Ethiopia – update on Sudanese asylum seekers / Sherkole Camp 8th September 2011

Sudanese asylum seekers, new emergencies

Recent UN reports show that at least 50,000 civilians (and possibly many more) have fled their homes in various parts of Blue Nile State due to fighting on Friday, September 2.

The Sudanese Red Crescent Society estimates that some 30,000 to 40,000 people fled from Ed Damazine into the northern part of Blue Nile State. Another group of 20,000-25,000 Sudanese crossed into Ethiopia from Kurmuk, Geissan and Menza.

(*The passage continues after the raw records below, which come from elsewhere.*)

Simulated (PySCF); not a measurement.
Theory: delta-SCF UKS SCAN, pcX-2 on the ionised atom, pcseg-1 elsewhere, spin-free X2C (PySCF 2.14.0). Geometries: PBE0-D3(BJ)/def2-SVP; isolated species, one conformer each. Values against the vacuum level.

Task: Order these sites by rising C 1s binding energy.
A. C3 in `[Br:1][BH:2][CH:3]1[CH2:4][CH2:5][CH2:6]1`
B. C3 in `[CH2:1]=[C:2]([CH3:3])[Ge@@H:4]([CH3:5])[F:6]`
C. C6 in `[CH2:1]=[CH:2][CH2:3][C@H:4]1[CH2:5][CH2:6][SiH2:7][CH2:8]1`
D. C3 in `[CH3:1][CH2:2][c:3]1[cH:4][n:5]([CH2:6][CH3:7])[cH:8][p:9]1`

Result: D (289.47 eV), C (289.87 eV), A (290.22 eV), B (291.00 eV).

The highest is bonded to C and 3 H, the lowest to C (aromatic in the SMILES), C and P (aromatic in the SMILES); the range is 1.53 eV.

The UNHCR and the Administration for Refugees and Returnee Affairs (ARRA) found during visits at the weekend that although many have been displaced from Blue Nile and sheltered along the Ethiopia-Sudan border, the majority of them were not willing to move to camps inside Ethiopia.

Traumatization and shock due to the sudden attack in the form of a night bombing raid was observed as the panic and horror lingered. Most of those who fled were anxious about the properties, businesses, cattle and homes they left behind.  Understandably, they want to go back, but are unsure of the security situation.

The UNHCR confirmed that only 2700 people were willingly brought to Sherkole Camp inside Ethiopia.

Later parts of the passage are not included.